On May 8, 2014, Dean Baker writes on Nation Of Change:
Remember Paul Krugman yelling that huge budget deficits will impose an enormous burden on our children and threaten to sink the economy? You probably don’t remember this because he has been strongly arguing the opposite position for the last five years.
This is why it was striking to see the NYT opinion page’s description of Krugman’s column last week which has Krugman referring to a “fiscal crisis.” Krugman absolutely does not believe there was a fiscal crisis. Krugman’s column discussed the financial crisis and the economic downturn that followed the collapse of the housing bubble.
The NYT description was surely a mistake rather than an attempt to put words in the mouth of the paper’s most prominent columnist. It is still worth asking how a mistake like this can be made, and more importantly, how it can slip by the paper’s editors and remain posted for the better part of a day.
Promoting concerns about the budget deficit is a major industry in Washington. It is centered in a number of organizations that were started and/or funded by Wall Street tycoon Peter Peterson, including the Concord Coalition, Fix the Debt, the Committee for a Responsible Federal Budget, and of course the Peter G. Peterson Foundation. These organizations can always count on respectful treatment in the media, basically because almost anyone with lots of money can count on respectful treatment from the media.
But the impact goes much deeper than can be explained simply by the billions of dollars floating out of Peterson’s pocketbook. The deficit crisis story clearly resonates with our everyday understanding of the world. We all know that we can’t continually spend more than we earn, so why should the federal government be any different?
It is easy to tell the story of how the federal government is different and why it has to be different, as anyone who has ever been through an intro econ class should know. The government must use deficits to fill gaps in demand when the private sector does not spend enough. If the government doesn’t run large deficits in such situations, the result is high unemployment like what we see today.
Also, unlike the rest of us who expect to die at some point, the government should be around indefinitely. It doesn’t have to pay back its debt. In this sense it is like a corporation, many of which continually add to their indebtedness over time.
The CEO of GE will not get a warm reception from shareholders if he has to explain that profits have tanked, but he paid off the company’s debt. The priorities of a corporation are different than for a household, just as is the case for the government.
But, it is easy for even well-educated people to be confused on issues like this. And when you have deep-pocketed folks like the Peterson crew promoting such confusion it compounds the problem.
The situation is similar to having a group of well-funded and well-credentialed astronomers who insisted the sun goes around the earth. If this group regularly mocked the scientists who pointed to the evidence the earth goes around the sun – telling people to look at what they can see with their own two eyes – most people would likely still believe the sun orbits the earth.
This is the situation we face in economics today. Tens of millions of people are needlessly unemployed or underemployed because those with money and power are happy to use it to promote confusion on the issue. As a result, we have a budget policy that keeps unemployment high. After all, the stock market is up, the rich are happy, what seems to be the problem?

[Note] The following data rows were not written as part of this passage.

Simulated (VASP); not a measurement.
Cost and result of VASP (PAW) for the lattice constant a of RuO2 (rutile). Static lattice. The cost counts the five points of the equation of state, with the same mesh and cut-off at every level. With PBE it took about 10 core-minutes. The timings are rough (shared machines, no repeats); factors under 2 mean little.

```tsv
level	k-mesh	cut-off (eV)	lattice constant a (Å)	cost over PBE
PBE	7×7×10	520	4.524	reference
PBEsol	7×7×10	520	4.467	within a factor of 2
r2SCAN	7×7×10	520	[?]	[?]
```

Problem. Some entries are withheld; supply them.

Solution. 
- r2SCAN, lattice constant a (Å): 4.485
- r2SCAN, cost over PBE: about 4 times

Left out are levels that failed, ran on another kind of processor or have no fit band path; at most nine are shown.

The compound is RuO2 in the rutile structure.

This state of affairs should argue for a paper like the NYT to be especially careful. By hosting columnists like Krugman, and also running some very good pieces on budget and economic issues in its business and new “Upshot” section, the NYT has helped to inform millions of readers on how the economy works. However it writers and editors are subject to the same prejudices on issues involving deficits and debt as anyone else. The paper needs to be aware that mistakes like this can slip into print or cyberspace if people are not alert to the problem.
At a more basic level this mistake shows the enormity of the task involved in changing public thinking and policy on the most important economic issue facing the country today. It took centuries to get people to understand the earth orbits the sun. If it takes as long to get the public to understand and our politicians to understand the economy, billions of people will suffer needlessly.